Workers End Standoff at South Korean Auto Plant; Who won the epic battle?
Violent, fiery clashes between the police and workers at a South Korean auto factory ended on Thursday after the company agreed to keep half the workers at the plant rather than lay them all off in a restructuring, union and company officials said.
After the concession by Ssangyong Motor Company, South Korea’s fifth-largest automaker, the workers agreed to end their 77-day occupation of the plant, which had virtually become war zone. The confrontation was closely monitored by foreign investors as a test of will both for South Korean unions, known for their militant activism, and for President Lee Myung-bak’s government, which has vowed to ensure more “flexibility” for companies to shed workers at times of economic distress.

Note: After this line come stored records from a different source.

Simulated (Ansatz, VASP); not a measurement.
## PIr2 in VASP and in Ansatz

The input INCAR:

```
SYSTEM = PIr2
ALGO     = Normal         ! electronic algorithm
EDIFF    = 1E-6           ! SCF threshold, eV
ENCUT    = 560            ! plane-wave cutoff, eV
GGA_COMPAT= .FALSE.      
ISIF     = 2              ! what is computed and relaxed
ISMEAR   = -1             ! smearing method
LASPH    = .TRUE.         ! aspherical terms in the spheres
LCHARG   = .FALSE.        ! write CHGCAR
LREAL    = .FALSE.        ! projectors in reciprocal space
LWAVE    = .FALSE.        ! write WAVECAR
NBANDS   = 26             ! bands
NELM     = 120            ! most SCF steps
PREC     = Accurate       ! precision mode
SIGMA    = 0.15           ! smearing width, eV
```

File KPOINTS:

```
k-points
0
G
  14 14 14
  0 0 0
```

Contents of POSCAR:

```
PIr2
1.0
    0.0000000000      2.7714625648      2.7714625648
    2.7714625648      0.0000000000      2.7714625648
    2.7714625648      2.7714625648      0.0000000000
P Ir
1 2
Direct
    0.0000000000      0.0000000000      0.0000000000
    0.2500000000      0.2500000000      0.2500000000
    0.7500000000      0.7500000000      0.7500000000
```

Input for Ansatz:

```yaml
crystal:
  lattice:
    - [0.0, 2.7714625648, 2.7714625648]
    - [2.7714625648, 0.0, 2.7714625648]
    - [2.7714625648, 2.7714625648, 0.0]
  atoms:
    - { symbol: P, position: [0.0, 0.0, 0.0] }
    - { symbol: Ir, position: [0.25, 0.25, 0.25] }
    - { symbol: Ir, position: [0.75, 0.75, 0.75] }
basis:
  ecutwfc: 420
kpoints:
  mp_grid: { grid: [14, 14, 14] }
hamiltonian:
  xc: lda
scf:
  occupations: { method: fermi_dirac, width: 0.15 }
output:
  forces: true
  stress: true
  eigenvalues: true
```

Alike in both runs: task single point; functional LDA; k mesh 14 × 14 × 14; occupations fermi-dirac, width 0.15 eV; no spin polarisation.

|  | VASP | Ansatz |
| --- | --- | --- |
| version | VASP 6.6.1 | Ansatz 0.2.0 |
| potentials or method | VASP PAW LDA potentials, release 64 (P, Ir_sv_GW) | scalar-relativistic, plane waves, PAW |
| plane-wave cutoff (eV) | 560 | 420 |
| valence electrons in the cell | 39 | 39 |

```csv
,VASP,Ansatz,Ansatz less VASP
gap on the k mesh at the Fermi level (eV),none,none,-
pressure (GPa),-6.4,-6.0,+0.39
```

Picking his way past the ranks of riot police and the barricaded factory gates, it was Ssangyong’s chief financial officer who came out to break the news to the waiting journalists.
“The 77-day strike is over,” he said.
“Are you relieved?” asked the a reporter.
“It may have come a bit late,” he replied, “but we’re glad it has ended peacefully.”
“We are relieved that we have avoided the worst-case scenario,” said Lee Yoo-il, a court-appointed top manager of Ssangyong. “We hope this is the beginning of reviving our company.”
In a series of raids this week on the plant, about 40 miles south of Seoul, police commandos rappelled from helicopters as workers hurled firebombs. Hundreds were injured. By Wednesday, the police had overrun most of the facility and cornered 500 workers in a paint shop filled with flammable liquids.
Outside the plant, sporadic clashes continued even after the deal was signed. Non-union workers and burly men hired by management for security beat at least one journalist and a few union sympathizers while police officers looked on. One man, with blood flowing from his face, was carried away in an ambulance. Some in the crowd cursed the police, saying they were slow to intervene.
It is the smallest of South Korea’s car makers, and it specialises in making gas-guzzling sports-utility vehicles, including a car often cruelly championed by reviewers for its ugliness, the Rodius. Its niche did not make it best-placed to ride out the global recession. Ssangyong filed for bankruptcy protection in January as sales fell and debt mounted. Some 2,000 workers have since left the company voluntarily. The company announced a restructuring and cost-cutting program in April that called for the layoffs of 36 percent of the company’s remaining work force, including all 970 workers at the plant here. The workers began occupying the plant on May 22.
Earlier this year Ssangyong’s Chinese backer, the Shanghai Automotive Industry Corp, gave up management control and it went into receivership. The court-appointed managers insisted that for the company to survive they needed to lay off more than 2,500 staff, a third of the total workforce. And that is when the real trouble began.
Many workers did choose temporary redundancy, but 600 of those earmarked for the sack took to the barricades. “It is bad management and their bad decisions that have caused the problems, but only the workers who are facing the consequences,” said one worker.
The management had attempted to reach a compromise, promising to guarantee 40% of the strikers’ jobs in return for their surrender, but the union stuck to its demand for all jobs to be saved. In the end, the deal they are reported to have accepted does not look all that different to the one on offer earlier.
The compromise between the union and management, which will retain 48 percent of the jobs at the factory, diffused further violence. As the news of the deal spread, workers’ family members and supporters gathered at the factory gates. The workers began to leave the factory on police buses. They were greeted by supporters holding placards and banners and singing labor songs as they stepped off the buses in downtown Pyeongtaek, and workers hugged their tearful wives and children.